The Sentencing Project has released its latest report on racial disparities in policing in America. 

The report is called One in Five: Disparities in Crime and Policing. The report is another example of the longtime criminal justice reform advocates at The Sentencing Project pushing for reform. In its eyes, the battle is over effective and humane responses to crime that minimize imprisonment and criminalization of youth and adults by promoting racial, ethnic, economic and gender justice.

The report’s title is based on the “generational shift” as the authors described it that saw one in three Black men born in 1981 likely to see imprisonment drop to one in five in 2001. 

Some of the report’s biggest takeaways included Black Americans were 9.3 times as likely as whites to be homicide victims in 2020, American Indians were 4.3 times as likely, and Latinxs were 1.9 times as likely, based on age-adjusted figures. The authors noted homicide is generally an intra-racial crime, these figures correspond to higher rates of homicide offending among these communities of color, which is attributable to spatially-concentrated urban

poverty resulting from longstanding and ongoing segregation, discrimination and disinvestment.

Another takeaway further reinforced how racist traffic stops can be, and how much that is a problem, given the millions that are happening every year across America. The authors noted among those they pull over, police are more likely to search Black and Latinx drivers (9.2%) than whites. But police are often less likely to find drugs or weapons among the Black and Latinx drivers that they search, compared to whites.

The latest data also continued to show Black and white Americans use illicit drugs at the same rates, but Black people make up about one in four people getting arrested for drugs. This means that 25% of all drug arrests are coming from the 14% of the population Black Americans make up. Additionally, the report notes in 2019, this population comprised 36% of arrests for serious violent crimes (51% for murder and nonnegligent manslaughter) and 30% of arrests for property crimes. When it came to marijuana, the disparities were very pronounced. The report notes in 2018, Black Americans were 1.2 times as likely to use marijuana as whites, but Blacks were 3.6 times as likely to be arrested for marijuana possession. 

“Ending racial inequity in the criminal legal system requires both effectively tackling disparities in serious criminal behavior and eliminating excessive police contact,” the authors noted. 

There was also a deep link between education, socioeconomics and incarceration. The authors noted in 2016, nearly two-thirds of imprisoned individuals had not completed high school, 17% had spent time in the foster care system, and 14% reported being homeless in the year before their arrest.

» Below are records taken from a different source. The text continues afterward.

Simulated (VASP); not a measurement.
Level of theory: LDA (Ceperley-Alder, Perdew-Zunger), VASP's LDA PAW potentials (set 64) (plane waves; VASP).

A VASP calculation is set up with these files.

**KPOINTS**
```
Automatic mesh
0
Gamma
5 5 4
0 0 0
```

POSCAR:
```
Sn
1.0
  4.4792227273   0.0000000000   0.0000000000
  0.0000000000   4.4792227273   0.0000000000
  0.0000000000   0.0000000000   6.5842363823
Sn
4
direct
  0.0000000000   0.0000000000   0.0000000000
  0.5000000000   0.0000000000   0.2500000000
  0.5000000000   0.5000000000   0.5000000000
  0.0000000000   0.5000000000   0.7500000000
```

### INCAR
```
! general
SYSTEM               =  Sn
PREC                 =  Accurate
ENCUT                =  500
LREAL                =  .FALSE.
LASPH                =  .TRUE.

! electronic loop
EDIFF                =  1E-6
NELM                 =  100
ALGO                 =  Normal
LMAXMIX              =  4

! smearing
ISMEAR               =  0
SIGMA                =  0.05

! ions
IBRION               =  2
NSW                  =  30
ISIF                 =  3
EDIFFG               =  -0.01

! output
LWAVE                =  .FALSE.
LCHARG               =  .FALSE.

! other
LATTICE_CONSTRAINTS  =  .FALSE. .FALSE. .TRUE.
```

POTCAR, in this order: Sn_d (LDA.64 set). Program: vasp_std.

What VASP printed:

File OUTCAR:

The report also noted that despite its death in New York City, stop-and-frisk tactics are very much alive and well, and as racist as ever. The report pointed to a 2022 analysis of the Milwaukee Police Department’s stop-and-frisk practices, conducted by the Crime and Justice Institute. The researchers found Black residents were 4.5 times as likely to get stopped by law enforcement, 10.1 times as likely to be subjected to a field interview, and 2.6 times as likely to be frisked as white residents.